With every new presidential administration comes new priorities. For President Biden’s administration, one theme stands out: climate change. One early action in this arena could impact the trucking industry. Namely, a recent executive order seeks to change the “social cost of carbon” calculation. Under the Obama administration, the social cost of carbon was estimated at $42 per ton. The Trump administration set it at $8 per ton. Some estimate that a Biden administration price tag could be as high as $125 per ton.
How does this impact trucking? Federal rule-makers are required to consider the costs and benefits of significant new regulations. With a higher cost of carbon, fuel efficiency gains help the benefits of related rules pass the cost-benefit test much quicker.

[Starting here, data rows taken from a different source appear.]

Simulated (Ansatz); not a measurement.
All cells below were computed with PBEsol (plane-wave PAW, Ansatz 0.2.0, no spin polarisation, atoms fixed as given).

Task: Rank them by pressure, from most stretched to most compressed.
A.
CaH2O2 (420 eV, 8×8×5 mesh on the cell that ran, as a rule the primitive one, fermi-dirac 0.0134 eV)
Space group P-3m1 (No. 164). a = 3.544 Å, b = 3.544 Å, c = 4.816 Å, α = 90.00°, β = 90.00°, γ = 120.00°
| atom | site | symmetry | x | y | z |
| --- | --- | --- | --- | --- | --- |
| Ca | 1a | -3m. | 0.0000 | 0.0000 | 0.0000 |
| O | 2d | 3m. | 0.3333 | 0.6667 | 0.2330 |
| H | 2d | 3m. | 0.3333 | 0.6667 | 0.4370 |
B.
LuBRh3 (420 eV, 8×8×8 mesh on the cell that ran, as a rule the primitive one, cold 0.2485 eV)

Trucking-related rules likely to get a boost from the new calculation:
- Mandatory speed limiters. We know what you’re thinking, “but isn’t the speed limiter rule about safety?” Some say yes but, let’s remember that FMCSA and NHTSA declined to estimate the number of crashes avoided in their last notice on this issue and demonstrated the benefits of the rule in terms of fuel efficiency gains.
- New trailer and tire regulations.
- New engine efficiency requirements.
All these rules cost consumers but, at $8 per ton, it takes a lot more benefit (e.g., carbon emissions reduction) to justify the cost. $125 per ton will get them there much quicker.